ADVERTISEMENT

SBI Expects Return On Assets To Touch Highest Level In 16 Years By 2020-21

State Bank of India had last achieved return on assets of more than 1 percent in 2004-05.

A customer uses an ATM at a State Bank of India branch at night in Bengaluru, India. (Photographer: Karen Dias/Bloomberg)
A customer uses an ATM at a State Bank of India branch at night in Bengaluru, India. (Photographer: Karen Dias/Bloomberg)

State Bank of India expects its return on assets—an indicator how profitable a company is relative to its assets—to touch its highest level in 16 years by the fiscal ending March 2021 as the lender’s operating metrics improve and credit costs fall.

India’s largest bank targets its return on assets at 0.4-0.5 percent for 2019-20 and at 0.9-1.0 percent for 2020-21, the management said at a post-earnings analyst meet on Wednesday. SBI had last achieved return on assets of more than 1 percent in 2004-05. The profitability metric fell and even contracted in the last few years as the bank struggled with asset quality issues.

But SBI has been reporting a decline in bad loans for the past few quarters. Its net non-performing assets as a percentage of net advances were at their lowest in at least 10 quarters in the three months ended September. The bank’s profit, too, trebled over the last year during the period, aided by its stake sale in its life insurance subsidiary.

Opinion
Q2 Results: State Bank Of India’s Profit Beats Estimates On SBI Life Stake Sale

Key Highlights From The Analyst Meet

  • SBI targets sub-1 percent credit cost by 2020-21—credit cost was 250 basis points in 2018-19 and 198 basis points as of September 2019.
  • Made full provision on two large corporate steel accounts and expects significant recoveries in the second half of the fiscal.
  • Expects an improvement in asset quality in the second half of 2019-20, with slippage ratio falling to less than 2 percent versus 2.2 percent in the first six months.
  • Focus on credit quality impacting growth.
  • Bank expects credit growth of 10 percent/12 percent in FY20/21.
  • Loan growth to be primarily driven by retail and higher rated corporate loans.
  • Net interest margin expected at 3.15 percent/3.2 percent in FY20/21.
  • Bank has seen minimal impact of reducing the rate offered on saving deposit from 4 percent to 3 percent.
  • Expects value unlocking from SBI Cards business in a few quarters.
  • Bank’s subsidiaries (insurance, AMC and cards) are scaling up steadily with healthy return on equity.

Retail Banking Focus

  • SBI aims to grow 18-20 percent in retail housing.
  • Plans to tie-up with microfinance lenders and NBFCs to build agri-lending.
  • Focus on lowering the risk in SME book by having a greater mix of asset-backed business in the segment.

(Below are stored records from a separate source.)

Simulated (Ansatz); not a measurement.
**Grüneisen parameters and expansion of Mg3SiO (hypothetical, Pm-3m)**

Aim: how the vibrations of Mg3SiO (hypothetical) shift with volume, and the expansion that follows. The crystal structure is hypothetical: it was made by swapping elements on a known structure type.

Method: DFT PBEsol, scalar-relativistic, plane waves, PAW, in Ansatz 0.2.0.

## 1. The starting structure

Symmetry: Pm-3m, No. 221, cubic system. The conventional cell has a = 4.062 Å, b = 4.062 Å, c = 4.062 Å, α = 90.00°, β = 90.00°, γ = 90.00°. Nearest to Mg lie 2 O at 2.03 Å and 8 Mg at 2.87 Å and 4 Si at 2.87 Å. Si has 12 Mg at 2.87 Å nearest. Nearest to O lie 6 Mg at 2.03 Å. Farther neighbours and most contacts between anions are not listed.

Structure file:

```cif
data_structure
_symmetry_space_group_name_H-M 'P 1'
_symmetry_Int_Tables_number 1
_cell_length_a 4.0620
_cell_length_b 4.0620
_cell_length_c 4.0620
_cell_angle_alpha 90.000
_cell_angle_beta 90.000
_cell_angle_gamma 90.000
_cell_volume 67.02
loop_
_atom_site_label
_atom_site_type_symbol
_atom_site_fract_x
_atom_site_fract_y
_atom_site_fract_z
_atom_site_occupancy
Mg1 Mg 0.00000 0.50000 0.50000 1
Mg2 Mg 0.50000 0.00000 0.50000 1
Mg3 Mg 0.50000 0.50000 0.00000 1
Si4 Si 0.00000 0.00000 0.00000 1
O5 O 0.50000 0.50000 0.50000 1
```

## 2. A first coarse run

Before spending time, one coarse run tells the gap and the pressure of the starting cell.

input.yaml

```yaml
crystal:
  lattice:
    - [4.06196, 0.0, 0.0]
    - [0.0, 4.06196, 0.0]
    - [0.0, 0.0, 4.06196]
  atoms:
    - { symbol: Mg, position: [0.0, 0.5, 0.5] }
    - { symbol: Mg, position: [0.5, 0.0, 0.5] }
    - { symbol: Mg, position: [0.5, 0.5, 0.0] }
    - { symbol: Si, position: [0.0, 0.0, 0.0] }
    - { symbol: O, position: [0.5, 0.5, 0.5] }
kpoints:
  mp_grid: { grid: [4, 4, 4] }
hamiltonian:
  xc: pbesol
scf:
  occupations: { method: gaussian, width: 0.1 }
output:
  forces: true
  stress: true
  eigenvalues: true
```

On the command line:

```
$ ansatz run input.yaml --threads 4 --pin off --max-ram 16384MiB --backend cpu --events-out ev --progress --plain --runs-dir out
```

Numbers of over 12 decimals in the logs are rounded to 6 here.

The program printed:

Here’s What Brokerages Have To Say

UBS

  • Believes the bank has a strong retail liability franchise, while asset quality challenges exist in the near term.
  • Post recent correction, the stock is trading at 0.7 times its estimated price-to-book value for FY21.
  • Maintains target price at Rs 375 a share.

HSBC

  • The risk of some chunky corporate stress is not fully behind (for instance, in telecom and housing finance companies)
  • Expects the bank to have strong buffers.
  • Target price unchanged at Rs 400.
  • Values the bank at 1.2 times its FY22 consolidated book value per share.

Edelweiss

  • Given the substantial risk aversion, the stock is expected to do well.
  • Maintains ‘Buy’ with a target price of Rs 390 apiece.

Axis Capital

  • Maintains ‘buy’ with a target price of Rs 360 a share.
  • Despite attractive valuations, SBI has lagged its private peers in performance given the bad loan problems.
  • Second quarter provides comfort. Despite few exposures to NBFCs/telecom, a sharp reduction in credit costs is expected. That should improve RoA.
  • Subsidiaries are now lot more valuable—at a 10 percent holding company discount. They now contribute about 40 percent to the brokerage’s target price.

The highlights from analyst meet has been compiled from the research reports of Citi, HSBC, Jefferies, Edelweiss, Axis Capital and UBS.